08 July 2020

OECD releases model rules for data reporting by platform operators for sellers in the sharing economy

Executive summary

On 3 July 2020, the Organisation for Economic Cooperation and Development (OECD) released Model Rules for Reporting by Platform Operators with respect to Sellers in the Sharing and Gig Economy (the Model Rules or the report) as approved by the OECD/G20 Inclusive Framework on Base Erosion and Profit Shifting (BEPS) on 29 June 2020. The Model Rules lay out a system for requiring digital platforms to collect information on the income realized by those offering accommodation, transport and personal services through platforms and to report the information to tax authorities.

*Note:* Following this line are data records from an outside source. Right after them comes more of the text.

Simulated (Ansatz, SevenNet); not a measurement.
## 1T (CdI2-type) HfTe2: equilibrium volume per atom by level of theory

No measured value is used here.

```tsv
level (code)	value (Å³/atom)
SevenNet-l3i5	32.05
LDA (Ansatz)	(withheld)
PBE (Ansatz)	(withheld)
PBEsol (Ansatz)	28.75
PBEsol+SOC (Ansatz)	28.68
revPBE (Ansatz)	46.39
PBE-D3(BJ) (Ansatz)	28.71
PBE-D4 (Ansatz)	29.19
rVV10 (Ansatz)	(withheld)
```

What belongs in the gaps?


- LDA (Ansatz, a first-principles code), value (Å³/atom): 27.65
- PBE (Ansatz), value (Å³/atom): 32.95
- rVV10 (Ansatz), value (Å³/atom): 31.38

The press release accompanying the release of the Model Rules includes a comment from Pascal Saint-Amans, Director of the OECD Centre for Tax Policy and Administration, that “The approval of the [Model Rules] by the G20/OECD Inclusive Framework on BEPS proves that multilateral solutions to address tax challenges in the digital economy are possible and that they are to the benefit of tax administrations, taxpayers and businesses alike.”

Work on the parallel effort led by the European Commission on this topic also has continued.1 A Commission proposal for amendment of the European Union (EU) Directive on Administrative Cooperation (Directive 2011/16/EU, also known as the DAC) to facilitate the collection and exchange of data from digital platform operators by national tax authorities is expected to be released in the coming days.

Detailed discussion

Background

At the 11th Plenary meeting of the Forum on Tax Administration (FTA)2 in 2017, FTA members agreed to work on a project to help ensure the effective taxation of the sale of goods or services in the sharing and gig economy. This project was referenced in the March 2018 OECD interim report to the G20 on Tax Challenges Arising from Digitalisation.3 A project group, led by the Italian Revenue Agency and the United Kingdom’s Her Majesty’s Revenue and Customs, was set up to carry out the work. The project group held several meetings and engaged with selected sharing and gig economy platform operators. At the 12th Plenary meeting of the FTA in 2019, the FTA members welcomed the publication of a report on the effective taxation of platform sellers in the sharing and gig economy, which summarizes the findings of the project group.4

On 19 February 2020, the OECD released a consultation document (the Consultation Document) on draft model rules for reporting of data by platform operators with respect to sellers in the sharing and gig economy.5 The Consultation Document set out 17 questions regarding key aspects of the draft model rules. On 15 April, the OECD released the public comments submitted on the draft model rules.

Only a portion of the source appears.